When John Allan took the helm at Sensis in 2012, he inherited a print-focused, sales-driven directory organization that still rewarded its top sales performers with an annual international reward trip that cost the company millions of dollars, even in years when sales results were poor. The trip was a long tradition at Sensis. For many sales reps, it was the reasons they got up in the morning and hustled. The sales trip died a quick death once Allan took over. It was the first of many sacred cows to be slaughtered.
At last month’s BIA/Kelsey ENGAGE conference in Austin, Texas, Allan gave a candid and detailed account of the radical change effort he’s leading Sensis through. The effort was about ensuring the company’s survival – something far from assured on Allan’s first day on the job — and positioning it to transform into a sustainable fully digital business.
Today 60 percent of Sensis’s revenue comes from digital if you exclude the company’s very robust White Pages business, an anomaly unique to Australia. Including White Pages the ratio is closer to 50-50.
While Allan’s change effort has touched on all aspects of the organization, radically changing the sales force was the key to saving the company.
“The epiphany for me as CEO was, when we looked forward we understood that our print business was declining and we had an unsustainable sales model,” Allan said during his talk in Austin. “If we continued with the current cost behavior at the organization, Sensis in the future would potentially not exist. So we had to completely rethink how we went to market. And rethink our entire sales organization.”
The video below shows Allan’s entire presentation at ENGAGE, which includes details on how Allan changed the company’s culture, operating model and technology, with a special emphasis on changes to the sales organization, which is now much smaller and highly segmented.
Allan’s focus was to make the sales organization (and the company overall) less costly and more customer focused. Some of the drivers included shifting much more investment into service personnel vs sales personnel, focusing on servicing only the most profitable customers, while ever-greening the least profitable ones. And moving the entire organization, sales, service and product, in a verticalized direction.

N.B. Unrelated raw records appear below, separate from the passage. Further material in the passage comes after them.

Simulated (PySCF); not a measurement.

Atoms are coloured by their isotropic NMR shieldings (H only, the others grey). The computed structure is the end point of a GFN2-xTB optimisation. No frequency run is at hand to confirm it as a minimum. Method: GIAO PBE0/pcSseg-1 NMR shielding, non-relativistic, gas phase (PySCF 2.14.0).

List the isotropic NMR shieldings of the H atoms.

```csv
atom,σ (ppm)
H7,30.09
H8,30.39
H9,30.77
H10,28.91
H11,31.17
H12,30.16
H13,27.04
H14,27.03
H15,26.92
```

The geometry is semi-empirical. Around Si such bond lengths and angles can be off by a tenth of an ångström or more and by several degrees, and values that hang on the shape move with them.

The process is ongoing, but Sensis has already dramatically reduced its sales costs, which have allowed it to protect margins as its print revenues continue their secular decline. It has also seen a positive impact on churn from the shift to a more service oriented model. It’s NPS scores (now measured at every interaction) are rising and the company has a clear view on the profitability of each customer, something it didn’t have when Allan arrived in 2012. A big move has been to implement a new customer segmentation that used 14 factors to determine which channel to assign a customer. The factors include revenue, profitability, category, geography, life cycle and so on.
“For me, this was the biggest game changer for the sales organization,” Allan said.
The three plus year change process has been dramatic for Sensis. Allan estimated that 80 percent of the people who were there when he arrived are gone. Other companies that have undergone similar levels of change, including Solocal and Yellow Pages Canada, report similar levels of turnover. Allan makes the case that the radical change at Sensis was required to survive. The Sensis experience offers one possible template for other publishers at a similar stage to follow.